A cartoonist's life is a 'funnies' life

You must be able to draw well, but good ideas are even more important. The best advice: ' Write what you know,' says 'luann's' Greg Evans.

Greg Evans loves his job. "It's so simple," he says. "You could end up on a deserted island, and as long as there's mail service, all you need is a stack of paper, a pencil, and a marker, and you're all set."

Mr. Evans is a cartoonist. He's been drawing his "Luann" comic strip, about a teenage girl, for 15 years. "Luann" now appears in 350 newspapers.

Evans lives in San Marcos, southern California, and works at home. His studio used to be a bedroom.

What's it like to be a cartoonist?

He gets to work when he wants to, but he likes working from 9 to 5. He starts his day by checking his e-mail to see what Luann's fans are saying. Then he starts writing or drawing.

"The drawing is the mechanical part," he says. "I can listen to music. The writing part requires more quiet, private time. I'll drift around the house and sit in the corner." It looks as though he's doing nothing, "But I'm actually working very, very hard."

"Luann" is not a "gag a day" strip. His strength as a cartoonist is in developing story lines and characters, Evans says.

But it took a long time for him to come up with a good idea for a comic strip. He had to keep trying and trying.
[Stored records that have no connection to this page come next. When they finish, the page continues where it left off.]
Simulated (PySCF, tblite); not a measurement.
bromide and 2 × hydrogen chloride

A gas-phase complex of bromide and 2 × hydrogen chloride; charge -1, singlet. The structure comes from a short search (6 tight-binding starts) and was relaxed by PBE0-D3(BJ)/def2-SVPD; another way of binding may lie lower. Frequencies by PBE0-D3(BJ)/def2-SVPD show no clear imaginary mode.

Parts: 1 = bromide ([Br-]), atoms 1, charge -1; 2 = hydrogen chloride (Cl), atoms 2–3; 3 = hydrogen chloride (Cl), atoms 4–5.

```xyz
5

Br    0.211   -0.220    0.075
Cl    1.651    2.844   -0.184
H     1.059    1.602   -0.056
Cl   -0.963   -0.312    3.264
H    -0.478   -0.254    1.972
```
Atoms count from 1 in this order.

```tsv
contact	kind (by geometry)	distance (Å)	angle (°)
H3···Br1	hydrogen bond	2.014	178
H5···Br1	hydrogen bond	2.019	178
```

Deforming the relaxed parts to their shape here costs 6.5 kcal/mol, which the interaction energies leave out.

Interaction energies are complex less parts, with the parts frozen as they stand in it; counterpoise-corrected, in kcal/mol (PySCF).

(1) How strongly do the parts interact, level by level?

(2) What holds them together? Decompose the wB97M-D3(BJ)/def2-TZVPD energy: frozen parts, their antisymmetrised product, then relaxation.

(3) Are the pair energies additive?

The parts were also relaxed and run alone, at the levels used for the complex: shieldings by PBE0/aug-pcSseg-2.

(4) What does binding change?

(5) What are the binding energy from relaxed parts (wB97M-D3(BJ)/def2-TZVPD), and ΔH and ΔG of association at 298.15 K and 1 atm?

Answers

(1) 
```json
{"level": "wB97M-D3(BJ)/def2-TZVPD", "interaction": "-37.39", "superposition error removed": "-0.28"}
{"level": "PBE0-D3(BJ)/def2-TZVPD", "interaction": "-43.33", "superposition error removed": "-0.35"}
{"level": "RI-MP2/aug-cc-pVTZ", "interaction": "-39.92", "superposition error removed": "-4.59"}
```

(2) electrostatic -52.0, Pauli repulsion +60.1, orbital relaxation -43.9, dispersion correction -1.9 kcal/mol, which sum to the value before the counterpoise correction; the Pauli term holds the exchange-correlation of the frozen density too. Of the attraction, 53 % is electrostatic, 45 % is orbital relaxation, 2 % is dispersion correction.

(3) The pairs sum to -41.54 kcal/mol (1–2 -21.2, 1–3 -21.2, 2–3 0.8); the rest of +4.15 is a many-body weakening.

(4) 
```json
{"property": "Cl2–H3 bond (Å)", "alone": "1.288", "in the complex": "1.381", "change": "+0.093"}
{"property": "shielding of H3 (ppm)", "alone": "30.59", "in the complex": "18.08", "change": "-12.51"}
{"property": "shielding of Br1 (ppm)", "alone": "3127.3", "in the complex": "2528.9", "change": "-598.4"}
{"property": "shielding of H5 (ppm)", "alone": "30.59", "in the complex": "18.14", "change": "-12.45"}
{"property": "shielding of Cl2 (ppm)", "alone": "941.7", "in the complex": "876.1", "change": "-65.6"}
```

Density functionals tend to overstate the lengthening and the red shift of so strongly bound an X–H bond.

Ever since he was a kid, Evans says, he wanted to be a cartoonist. In college he began sending his ideas to syndicates. (Syndicates are companies that promote, sell, edit, and distribute comics, columns, and puzzles to newspapers.)

Being a syndicated cartoonist was Evans's dream. "It's one of the easiest jobs in the world to apply for," he says, "but one of the hardest to get."

Each year, thousands of wannabe cartoonists send in sample strips. And each year, thousands are rejected. (A spokesman for King Features, a major syndicate, says that his company accepts only three new strips a year.)

Evans tried about eight times over the course of several years. He kept recasting a couple of clownish characters. After each rejection, it took months for him to work up the courage to try again.

Finally, a syndicate asked him to send in a second batch of cartoons about two female roommates. Evans, then a high- school art teacher, knew he was getting close. That's when he decided to use his daughter's experiences as a preteen as his inspiration for "Luann."

His daughter is grown up now. "Hopefully, she's left behind enough material for years to come," he says. "Otherwise, I may have to go out and rent a teenager."

The big lesson for Evans was: "Write what you know." That's his best advice to anyone who wants to be a cartoonist. "As soon as I started tapping into my own life, my own experiences, and my own home," he says, "my writing was much more genuine."

Evans also got some good advice from Charles Schulz, the creator of "Peanuts." He read that Schulz said "You want your comic to be like a piano keyboard, with all the characters you need to play any 'tune' you can think of," Evans says. More characters also means more material. Every cartoonist faces the challenge of running out of material.

But, "If you have good characters," Evans says, "there's always a depth of material to dig into. You'd think the well would go dry after a while, but actually it gets deeper and deeper." Evans began with a handful of characters. Now he has about a dozen "regulars" in the strip.

Like all cartoonists, Evans works about two months ahead. That means he has to think way ahead about holidays he wants to work into the strip. During a very productive week, he might send his syndicate two weeks' worth of strips. No one else can draw the strip, so he must work ahead if he wants a vacation.

He can finish a daily strip in an hour. Sunday strips, because they're longer and in color, take twice as long. When he first started "Luann," no cartoonist used a computer. Today, some don't use pen and paper at all.

Evans isn't quite at that point. But he does use computers. Hand-lettering the strips is tedious, he says. So he wrote the alphabet and put it on a computer disk. After the strip has been scanned into his computer, he can type in the dialogue using the disk and it looks hand-lettered. He also uses the computer to add shading to the drawings and to color the Sunday strips. He sends his work to the syndicate electronically, too.